Jul 31, 2008


We've hit that point in the summer: the vibrancy of the season has given way to languor. All I want to do is lie in my coop, watch reruns of Gossip Girl and drink frappucinos. (Yo, Intern Bobby, fetch me another!) I need some excitement around here.

Then I realized our Le nozze di Figaro performances are only two months away. Better yet, in just one month, I will get to hang out with the cast when they get to town. (We're gonna be BFFs and stay up all night chatting about opera!)

The getting to town part for the artists is always something we need help with. (RTA just won't cut it in this case.) We need Pick-up Artists (har har har): volunteers to pick singers, directors and stage staff up at Hopkins Airport and take them to their lodging in downtown Cleveland. Click here if you're interested. As thanks, you'd receive a pair of tickets to a dress rehearsal. (And get to meet me, which, really now, is reason enough.)

Jul 28, 2008


Choose One:
a) Stuffing envelopes b) Stamping envelopes c) Sealing envelopes
d) Folding surveys e) Folding more surveys f) All of the Above

If you didn't choose F, you are sorely mistaken.
(And probably one of those glass half full type of people. Blech.)

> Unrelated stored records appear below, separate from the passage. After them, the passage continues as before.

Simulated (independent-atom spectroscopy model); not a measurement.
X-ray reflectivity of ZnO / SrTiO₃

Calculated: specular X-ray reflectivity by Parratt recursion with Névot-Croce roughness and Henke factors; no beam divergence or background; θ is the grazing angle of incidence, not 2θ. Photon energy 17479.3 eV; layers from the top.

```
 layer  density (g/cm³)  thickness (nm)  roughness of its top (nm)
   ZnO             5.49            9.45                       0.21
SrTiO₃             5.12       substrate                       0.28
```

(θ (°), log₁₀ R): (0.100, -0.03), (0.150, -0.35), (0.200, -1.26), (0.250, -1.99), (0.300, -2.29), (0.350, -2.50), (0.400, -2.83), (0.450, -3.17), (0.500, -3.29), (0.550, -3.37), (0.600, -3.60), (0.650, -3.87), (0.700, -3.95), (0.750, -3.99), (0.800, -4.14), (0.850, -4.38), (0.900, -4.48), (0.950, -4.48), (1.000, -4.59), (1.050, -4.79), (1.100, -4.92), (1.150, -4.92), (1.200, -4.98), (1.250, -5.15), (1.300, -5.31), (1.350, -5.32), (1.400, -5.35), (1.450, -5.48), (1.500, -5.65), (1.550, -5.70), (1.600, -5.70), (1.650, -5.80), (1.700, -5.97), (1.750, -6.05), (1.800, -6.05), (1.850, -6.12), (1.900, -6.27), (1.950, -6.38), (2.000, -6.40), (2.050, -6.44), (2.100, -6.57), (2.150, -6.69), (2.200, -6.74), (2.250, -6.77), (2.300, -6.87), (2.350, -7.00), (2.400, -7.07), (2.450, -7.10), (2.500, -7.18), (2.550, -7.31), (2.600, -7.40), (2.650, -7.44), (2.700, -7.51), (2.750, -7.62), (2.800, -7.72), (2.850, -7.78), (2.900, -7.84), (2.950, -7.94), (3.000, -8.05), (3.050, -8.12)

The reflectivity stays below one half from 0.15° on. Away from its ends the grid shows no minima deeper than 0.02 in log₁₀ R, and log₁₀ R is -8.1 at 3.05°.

Indeed, I was immersed figuratively and literally (see above) in putting together a humongous Opera Cleveland mailing. We had put together an Audience Survey to obtain some feedback on what y'all want to see on our stage. Y'all meaning 3,300 people. Meaning there were 3,300 surveys to fold and 6,600 envelopes to stamp and label. (Because we're nice like that and include a SASE.)

Because we're an arts non-profit, we did this ginormous mailing ourselves. Our staff pitched in, including Artistic Director Dean (above left) and Executive Director Will (above right).

So, many paper cuts and repetitive motion strains later, we're done. If you haven't received your survey in the mail yet, you should in the next few days. And if you don't, shoot me an email and I will PERSONALLY send one to you.

Jul 22, 2008


Oh, The Onion. But, seriously...I'm all about a Love Boat opera.
(Although I'd opt for a Fantasy Island opera first.)

Jul 18, 2008


(No fat jokes, please. Too obvious.)

Jul 11, 2008


When I'm chatting with civilians (i.e. people who have never seen an opera) about opera, a common question I receive is "how do people understand what the singers are saying?!"

Surtitles, baby.
Operas are just like watching a foreign movie; English translations of the libretto are projected onto a screen above the stage. And I just found out that they've been around for 25 years.

According to this article in the New York Times, a guy named Lotfi Mansouri introduced surtitles in 1983 for a production of Strauss’s “Elektra” at the Canadian Opera Company. Beverly Sills, head of New York City Opera at the time, took note and incorporated the technology into a production later that year.

Not everyone was or is a fan of surtitles, though. A critic called Sills a "philistine" for introducing surtitles to productions. (Only a purist would be calling my Bubbles a philistine! Next, I'm gonna hear that it was a travesty that she sang with The Muppets. Some of my best friends are Muppets!)

I concede that surtitles can take away slightly from the action and emotion onstage. But I'm of the opinion that clarifying that action with words can only enhance someone's opera viewing. Opera is not just for purists; it is for everyone.


Our Finance Director went to Disney World
and all I got was this lousy hat

I jest. Despite my ambivalence toward Mickey Mouse (see here), I'm kinda digging on this look for me. I feel like a mash-up--mouse chicken. Oh so po-mo.

I have a new office mate!

I'm taking a closer look at my spider friend Boris, who is a new occupant in the office. (I'm all about interspecies friendship.)

Jul 9, 2008


Summer spells C-A-M-P, even for Opera Cleveland. (But our version doesn't include making junk out of popsicle sticks and tree bark.)

No, this year Opera Cleveland is back at the arts day camp smART in the City, a program of the Cleveland Foundation. Fifth and sixth graders from Cleveland schools attend one of the eight sites around the city. Our site happens to be St. Jerome's.

Yesterday, I went there to hang out with the kids, who--of course--adored me.

I helped them create journal covers for each kid's "Passport to my Future," which is the theme of the program this summer. Then I watched them groove in the Movement portion of the day. I would have joined in, but thought it would be too distracting for them to witness my mad dancing skills. (No chicken can krump like this chicken.)

Later, in the music portion, we played "Drop the Needle." (Something Amy Winehouse should look into. Just a thought.) The name of this game is a little outdated since no one but nerdy audiophiles uses record players anymore. The instructor would play part of a CD and the kids had to guess what country the music was from.

The kids attend smART for five weeks, and at the end, there's a performance that features all that they learned. I will be there.

Jul 2, 2008

LOL chikn

(With respekt to those crazy cats who made cuteness paired with
improper grammar marginally amusing.)